Redefining Customer Service
Customer Support | Phone: 717-558-5975


 

Why Do IPC Standards Matter? Improved Product Quality and Reliability Improved Communication
Reduced Costs Improved Reputation and New Opportunities Terminology You Should Know
A History of IPC Standards Examples of IPC Standards Our Commitment to Quality

Guide to IPC Standards for PCBs

As manufacturers of printed circuit boards, or PCBs, know, ensuring quality throughout the manufacturing process is critical and requires careful attention at all phases. Adhering to standards from the trade association IPC can help.

What Is IPC?

IPC is the trade association for the electronic interconnection industry. It provides standards for the assembly and protection of electronic equipment, as well as training, market research and public policy advocacy.

IPC is a member-driven organization and has more than 4,800 member companies around the world. Its members include companies in all aspects of the global electronics industry, including designers, suppliers, board manufacturers, assembly companies and original equipment manufacturers.

The organization got its start in 1957 as the Institute for Printed Circuits. It later changed its name to the Institute for Interconnecting and Packaging Electronic Circuits due to the expansion to packaging and electronic assemblies from bare boards. In 1999, it adopted the name IPC, with the tagline Association Connecting Electronics Industries.

IPC has its headquarters in Bannockburn, Ill., and has other offices around the United States and the world, including in India, China, Sweden and Russia.

The American National Standards Institute has accredited IPC as a standard-developing organization. What are IPC standards? They are the most widely recognized acceptability codes in the electronics industry. The organization publishes standards for nearly every phase of the electronic product development cycle, including design, purchasing, assembly, packaging and more. IPC currently has more than 300 active standards and more than 1,000 standards in its resource library.

Committees of volunteers from across the electronics industry draft, edit and vote on IPC standards. More than 3,000 industry professionals across the globe participate in this process. Committees can include people from around the world, as members can participate via in-person meetings, teleconference and email.

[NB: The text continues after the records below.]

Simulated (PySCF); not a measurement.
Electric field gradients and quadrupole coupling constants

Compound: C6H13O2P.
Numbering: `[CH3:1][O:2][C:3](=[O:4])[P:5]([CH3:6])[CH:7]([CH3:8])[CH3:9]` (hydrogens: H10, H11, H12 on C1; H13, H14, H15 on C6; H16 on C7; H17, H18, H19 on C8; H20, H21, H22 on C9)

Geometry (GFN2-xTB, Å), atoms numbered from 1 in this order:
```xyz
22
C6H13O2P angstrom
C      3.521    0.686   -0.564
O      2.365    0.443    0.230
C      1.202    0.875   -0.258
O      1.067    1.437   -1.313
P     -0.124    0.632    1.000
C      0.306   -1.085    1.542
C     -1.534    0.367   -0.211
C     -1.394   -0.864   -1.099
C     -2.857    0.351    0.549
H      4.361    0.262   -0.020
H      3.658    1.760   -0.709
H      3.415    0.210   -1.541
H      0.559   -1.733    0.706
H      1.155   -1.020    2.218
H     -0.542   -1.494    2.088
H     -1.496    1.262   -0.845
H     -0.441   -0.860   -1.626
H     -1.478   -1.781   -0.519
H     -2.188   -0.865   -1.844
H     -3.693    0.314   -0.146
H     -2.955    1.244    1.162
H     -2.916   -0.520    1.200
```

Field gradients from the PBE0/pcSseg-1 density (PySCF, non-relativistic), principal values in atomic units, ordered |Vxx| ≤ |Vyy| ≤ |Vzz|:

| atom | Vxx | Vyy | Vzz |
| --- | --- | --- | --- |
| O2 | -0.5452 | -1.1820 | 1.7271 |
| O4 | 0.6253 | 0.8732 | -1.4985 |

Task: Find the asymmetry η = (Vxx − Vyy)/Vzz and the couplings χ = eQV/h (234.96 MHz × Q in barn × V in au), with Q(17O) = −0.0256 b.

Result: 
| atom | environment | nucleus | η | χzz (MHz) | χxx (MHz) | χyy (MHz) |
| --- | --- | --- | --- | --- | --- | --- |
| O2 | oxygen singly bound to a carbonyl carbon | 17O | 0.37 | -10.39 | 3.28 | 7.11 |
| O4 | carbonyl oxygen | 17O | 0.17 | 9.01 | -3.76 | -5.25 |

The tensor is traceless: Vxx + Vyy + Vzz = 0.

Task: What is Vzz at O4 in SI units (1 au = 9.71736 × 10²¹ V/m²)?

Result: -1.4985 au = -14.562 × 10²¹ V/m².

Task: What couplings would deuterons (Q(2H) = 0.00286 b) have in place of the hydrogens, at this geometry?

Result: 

The association provides validation services programs, including a standards gap analysis that helps organizations address manufacturing issues and determine what they need to do to reach compliance with standards. It maintains a qualified manufacturers list and qualified products to help you determine if a product complies with IPC standards.

There are more than 110 IPC-licensed training centers around the world. The organization also offers online and multimedia educational and training resources. It hosts educational events, as well as technical and management conferences including IPC APEX EXPO, which is the largest electronics manufacturing industry exhibition in North America, and APEX South China.

Additionally, the organization conducts market research and does work in government relations and environmental policy. IPC advocates for the electronics industry, with regulators around the world.

Why Do IPC Standards Matter?

Producing safe, reliable, high-performing PCB products requires persistent attention to detail and commitment to quality throughout the production process. Adhering to IPC standards throughout the process can help companies achieve that.

Just as the production processes for PCBs take a step-by-step approach, the IPC standards all build upon one another. You can implement an IPC standard for nearly every phase of production.

To achieve high-quality, reliable products that meet customer expectations, it’s essential for companies involved in the production of PCBs and the products that use them to commit to quality through the use of IPC standards for printed circuit boards.

Complying with IPC standards can help a company improve its processes and products in numerous ways. Here are four of the leading benefits.

Improved Product Quality and Reliability

Adhering to IPC standards throughout the manufacturing process can help companies improve the quality and reliability of their products. Creating products that perform better and last longer will help make a company more competitive and more profitable, as well as improve customer satisfaction.

IPC standards can help improve processes and also increase consistency in products. Using IPC standards when inspecting PCBs and other products can ensure consistent quality.

Improved Communication

Adhering to IPC standards helps improve communication both internally and externally by ensuring everyone is using the same terminology and agrees on expectations. Internally, employees who speak the same language can collaborate and more easily make the changes needed to make improvements. IPC standards also improve communication with customers, supplier vendors, regulators and others. Using the same terminology can prevent miscommunication that can lead to production delays and inconsistencies and, potentially, unhappy customers.

Reduced Costs

The improvements that result from using IPC standards can help reduce costs. Improving quality and minimizing miscommunications diminishes the likelihood of delays and reworks. IPC standards can also allow companies to minimize resource use and increase efficiency.

Improved Reputation and New Opportunities

Adhering to internationally recognized standards like those from IPC gives a company instant credibility. Even if someone knows nothing about your business, when they see you follow IPC standards, they can rest assured of your commitment to quality. IPC standards will enhance the quality of your products, improving your reputation. Ultimately, following these standards will help attract customers, open the door to new opportunities and make you more competitive.

Terminology You Should Know

To help users understand and work with its standards, IPC provides definitions of terms it uses. This common terminology can also help make communication more accurate and efficient across the industry. You can purchase a full list of names and definitions from IPC, but here are a few examples of the kinds of terms you may want to know.

IPC defines three classes of electronic products.

  • Class 1 – general electronic products: Class one products are for applications in which the primary requirement is the function of the completed assembly. This class includes most typical everyday products.
  • Class 2 – dedicated service electronic products: Class two products must have high reliability and extended life. Uninterrupted service is preferable, but not critical. The use environment of the product typically wouldn’t cause failures.
  • Class 3 – high-performance electronic products: Class three products must provide continued performance or performance on demand. There can be no equipment downtime, and the end-use environment may be exceptionally harsh. The equipment must function when required. This category includes critical systems such as life support systems.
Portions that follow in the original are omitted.